Is Naive Bayes Classification Supervised Or Unsupervised?
What kind of learning is naive Bayes classification—and why?
Naive Bayes classification is a form of supervised learning. It is considered to be supervised since naive Bayes classifiers are trained using labeled data, ie. data that has been pre-categorized into the classes that are available for classification.
This contrasts with unsupervised learning, where there is no pre-labeled data available. This type of learning seeks to find natural structures that may be present in a data set, with no pre-determined knowledge about how to classify the data.
The training of a simple naive Bayes classifier involves learning the probabilities that underpin the classification tasks that the classifier performs. Using pre-labeled data, these probabilities may be estimated from frequency counts of the data, based on which classes they fall into (ie. based on their pre-labeled classes).
More complex Bayes classification models assume generative distributions for the data being classified. Their training may involve learning the parameters of the assumed distributions rather than raw frequency counts.
Simple naive Bayes classification
Naive Bayes classifiers are often used for text classification tasks. A popular application of naive Bayes, for instance, is classifying emails into spam (ie. emails that you don’t wish to read) and ham (ie. emails that you do wish to read).
Naive Bayes classifiers assume conditional independence amongst the features (or input variables) of the data. This makes calculations much easier. In the case of simple text classification, this translates to assuming that the words in the text documents being analyzed are independent of each other within each class.
The conditional independence assumption, however, rarely holds true in the real world. Yet, naive Bayes classifiers perform surprisingly well in practice. To understand why this is the case, here’s a common-sense explanatory article.
Naive Bayes supervised learning in action—A simple illustration
To illustrate how naive Bayes classifiers learn through supervision, let’s look at a simple example.
Naive Bayes text classification
We’ll consider a text classification task. Say, we want to classify emails into one of two classes: Work-Related (WIP) or Personal.
Naive Bayes classifiers can learn as more and more (labeled) data is passed to them for training. To keep things simple, in our example we’ll assume that there are only 5 words in our vocabulary: “chores”, “pending”, “action”, “this” and “morning”.
Our goal will be to classify an email containing the single phrase “chores pending action” as either WIP or Personal.
This is an interesting task because this phrase could easily be interpreted as either work-related or personal—have you ever had chores to do at either work or at home, for instance?

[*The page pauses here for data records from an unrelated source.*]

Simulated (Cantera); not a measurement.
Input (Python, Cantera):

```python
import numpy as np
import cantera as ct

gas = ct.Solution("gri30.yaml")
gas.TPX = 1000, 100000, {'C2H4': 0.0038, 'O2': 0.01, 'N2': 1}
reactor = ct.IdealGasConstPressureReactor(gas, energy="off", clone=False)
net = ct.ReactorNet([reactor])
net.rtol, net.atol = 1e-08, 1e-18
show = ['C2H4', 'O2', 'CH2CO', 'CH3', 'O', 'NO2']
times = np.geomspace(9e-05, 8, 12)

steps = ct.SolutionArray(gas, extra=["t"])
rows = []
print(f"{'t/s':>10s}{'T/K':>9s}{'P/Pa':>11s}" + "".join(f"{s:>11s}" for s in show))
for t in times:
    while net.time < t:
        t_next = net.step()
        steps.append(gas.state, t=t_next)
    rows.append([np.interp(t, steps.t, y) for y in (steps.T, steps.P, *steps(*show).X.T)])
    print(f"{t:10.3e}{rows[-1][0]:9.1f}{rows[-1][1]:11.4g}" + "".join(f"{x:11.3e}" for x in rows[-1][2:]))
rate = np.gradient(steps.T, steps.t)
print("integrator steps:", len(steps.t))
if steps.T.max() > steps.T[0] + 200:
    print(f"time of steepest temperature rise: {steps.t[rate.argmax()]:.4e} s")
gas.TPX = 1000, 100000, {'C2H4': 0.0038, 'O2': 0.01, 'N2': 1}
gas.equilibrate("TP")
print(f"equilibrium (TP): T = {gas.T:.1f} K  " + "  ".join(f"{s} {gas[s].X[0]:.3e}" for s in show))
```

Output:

In this example we’ll see how this phrase (or more specifically, the email containing this phrase) can be classified based on the supervised training of the classifier.
We’ll also see how this classification can change with updated data—as new training data is received, the classification decision can change to reflect the updated supervised learning of the classifier.
Training data—First batch
Let’s consider a first batch of 100 emails for training our classifier.
Since the learning is supervised, each email is labeled with a class, either WIP or Personal.
Let’s assume there are 40 WIP emails and 60 Personal emails in the first batch.
We’ll also assume that we have the following frequency counts, ie. the number emails—classed as WIP or Personal—that include words from our vocabulary in them:
Word | No. of WIP emails in which the word appears | No. of Personal emails in which the word appears | TOTAL |
chores | 18 | 15 | 33 |
pending | 10 | 10 | 20 |
action | 6 | 12 | 18 |
this | 4 | 3 | 7 |
morning | 2 | 20 | 22 |
TOTAL | 40 | 60 | 100 |
Using Bayes theorem (see this article for an introductory explanation of Bayes theorem), we can find the probability that an email belongs to certain class—given that it has a certain word in it—as follows:
P(class | word) = [ P(word | class) * P(class) ] / P(word)
So, the probability that an email containing the phrase “chores pending action” (and nothing else) belongs to a certain class is:
P(class | chores pending action) = [ P(chores pending action | class) * P(class) ] / P(chores pending action)
This can be applied to each class, hence:
P(WIP | chores pending action) = [ P(chores pending action | WIP) * P(WIP) ] / P(chores pending action)
And,
P(Personal | chores pending action) = [ P(chores pending action | Personal) * P(Personal) ] / P(chores pending action)
We can calculate these using the data from our first training batch, as follows (for a detailed step-through of how this process works, see this example):
Word | P(word | WIP) | P(word | Personal) |
chores | 0.45 (=18/40) | 0.25 (=15/60) |
pending | 0.25 (=10/40) | 0.17 (=10/60) |
action | 0.15 (=6/40) | 0.20 (=12/60) |
this | 0.10 (=4/40) | 0.05 (=3/60) |
morning | 0.05 (=2/40) | 0.33 (=20/60) |
Probability | Calculation |
P(chores pending action | WIP) | 0.014 (=0.45*0.25*0.15*[1-0.10]*[1-0.05]) |
P(chores pending action | Personal) | 0.005 (=0.25*0.17*0.20*[1-0.05]*[1-0.33]) |
P(WIP) | 0.40 (=40/[40+60]) |
P(Personal) | 0.60 (=60/[40+60]) |
P(WIP | chores pending action) | 0.65 (=[0.014*0.40]/[(0.014*0.40)+(0.005*0.60)] |
P(Personal | chores pending action) | 0.35 (=[0.005*0.60]/[(0.014*0.40)+(0.005*0.60)] |
Note the role that the conditional independence assumption plays—without it, calculating P(chores pending action | class) would be far more difficult than the simple multiplications shown above.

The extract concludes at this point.